Trump's levies challenge global commerce regime

2018-09-26 08:30:24China Daily Editor : Li Yan ECNS App Download
US Trade Representative Charlene Barshefsky (left) exchanges documents with Chinese Trade Minister Shi Guangsheng after signing a landmark agreement in Beijing in November 1999. The deal paved the way for China's entry into the WTO. (Photo by Xu Jingxing/China Daily)

US Trade Representative Charlene Barshefsky (left) exchanges documents with Chinese Trade Minister Shi Guangsheng after signing a landmark agreement in Beijing in November 1999. The deal paved the way for China's entry into the WTO. (Photo by Xu Jingxing/China Daily)

Latest actions viewed as assault on international order

U.S. President Donald Trump's latest move to impose tariffs on a further $200 billion of Chinese imports is seen by many as a major challenge to the rules-based global trade system.

The tariffs come on top of the $50 billion already announced and are clearly an escalation of the trade tensions by the Trump administration.

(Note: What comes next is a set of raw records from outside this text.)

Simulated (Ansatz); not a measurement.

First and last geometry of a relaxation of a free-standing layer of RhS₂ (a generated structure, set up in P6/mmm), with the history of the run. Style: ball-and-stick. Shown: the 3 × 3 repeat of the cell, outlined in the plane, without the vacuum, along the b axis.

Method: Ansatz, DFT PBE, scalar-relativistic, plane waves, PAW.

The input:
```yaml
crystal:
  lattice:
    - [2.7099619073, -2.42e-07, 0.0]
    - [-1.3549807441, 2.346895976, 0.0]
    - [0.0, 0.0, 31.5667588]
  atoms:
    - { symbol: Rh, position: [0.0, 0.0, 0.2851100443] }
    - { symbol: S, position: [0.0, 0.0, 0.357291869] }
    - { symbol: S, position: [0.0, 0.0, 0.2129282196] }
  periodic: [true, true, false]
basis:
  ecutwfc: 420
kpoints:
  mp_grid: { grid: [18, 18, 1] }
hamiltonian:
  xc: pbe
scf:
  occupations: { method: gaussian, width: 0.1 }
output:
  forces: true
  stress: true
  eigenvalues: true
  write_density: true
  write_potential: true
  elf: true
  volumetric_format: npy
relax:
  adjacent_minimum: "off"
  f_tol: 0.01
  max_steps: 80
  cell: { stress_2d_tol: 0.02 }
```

The new tariffs came into effect on Monday at a rate of 10 percent, and this will be raised to 25 percent on Jan 1.

Beijing responded immediately, slapping tariffs on an additional $60 billion of U.S. products covering 5,207 categories.

Levied at two levels, 10 percent and 5 percent, these tariffs also took effect on Monday.

Trump, who has threatened to pull the U.S. out of the World Trade Organization, which he claims no longer acts in his country's interests, seems intent on disrupting an international order that has been in place since the end of World War II.

The WTO, formerly the General Agreement on Tariffs and Trade, was one of the three pillar institutions to emerge as a result of the Bretton Woods Conference of 1944, alongside the International Monetary Fund and the World Bank (originally the International Bank for Reconstruction and Development).

With Trump's tariffs affecting 2.5 percent of world trade, according to Dutch financial group ING, many now see his actions as a major assault on global commerce.

Meanwhile, China, which played no role in the birth of the existing order and only joined the WTO in 2001, is now seen as one of its strongest defenders. President Xi Jinping has frequently extolled the virtues of globalization, most famously at the World Economic Forum meeting in Davos in January last year.

He Weiwen, a former economic and commercial counsellor at the Chinese consulates in New York and San Francisco at the time of China's accession to the WTO, said Trump's challenge to the WTO order is unprecedented.

"During my time in the U.S. (1997-2003) neither (President Bill) Clinton nor (President) George W. Bush went totally against WTO rules. They were not pursuing an America First policy. Under Bush, there was a case of a steel import surcharge but that was an isolated case," he said.

"The Trump administration has not only challenged China but also the multilateral trade system, launching hostile conflicts against Mexico, Canada, the European Union and others."

China is right to respond to the U.S.' unilateral action with its own tariffs and must steer clear, unlike South Korea, of being intimidated into caving in to trade negotiations, He said.

Power shifting

U.S. Commerce Secretary Wilbur Ross said in March that South Korea would not have made concessions-allowing U.S. automakers greater access to its market and reducing steel exports to the U.S.-if there had not been the threat of tariffs on steel and aluminum exports.

"This goes against the whole system of trade rules. If we all behave like South Korea, then what is the point of the WTO? When its rules are undermined like this, the whole world trade order is in jeopardy."

Paul Cheng, a businessman and former Hong Kong politician and also author of On Equal Terms: Redefining China's Relationship with America and the West, said Trump's actions are indicative of the U.S. now showing the same disrespect for the WTO as it has for countries it has previously backed and then dumped.

"America would support some country and when they didn't want to support it anymore, they would just drop it. Now this is not a country but the WTO. They were a big supporter of the WTO at the beginning, but now the power is shifting, they don't like it. They are no longer calling the shots," he said.

Wang Huiyao, counselor for the State Council, China's Cabinet, and founder and president of the Center for China and Globalization, the Beijing-headquartered independent think tank, said the U.S.' recent trade actions suggest that it is becoming more unilateral while China is becoming increasingly multilateral on the world stage.

"It is not that China cannot see the faults in the current global governance system. There are numerous problems. These include inequalities between rich and poor and multinational companies out of control in terms of jurisdiction. The solution, however, is not to tear everything up."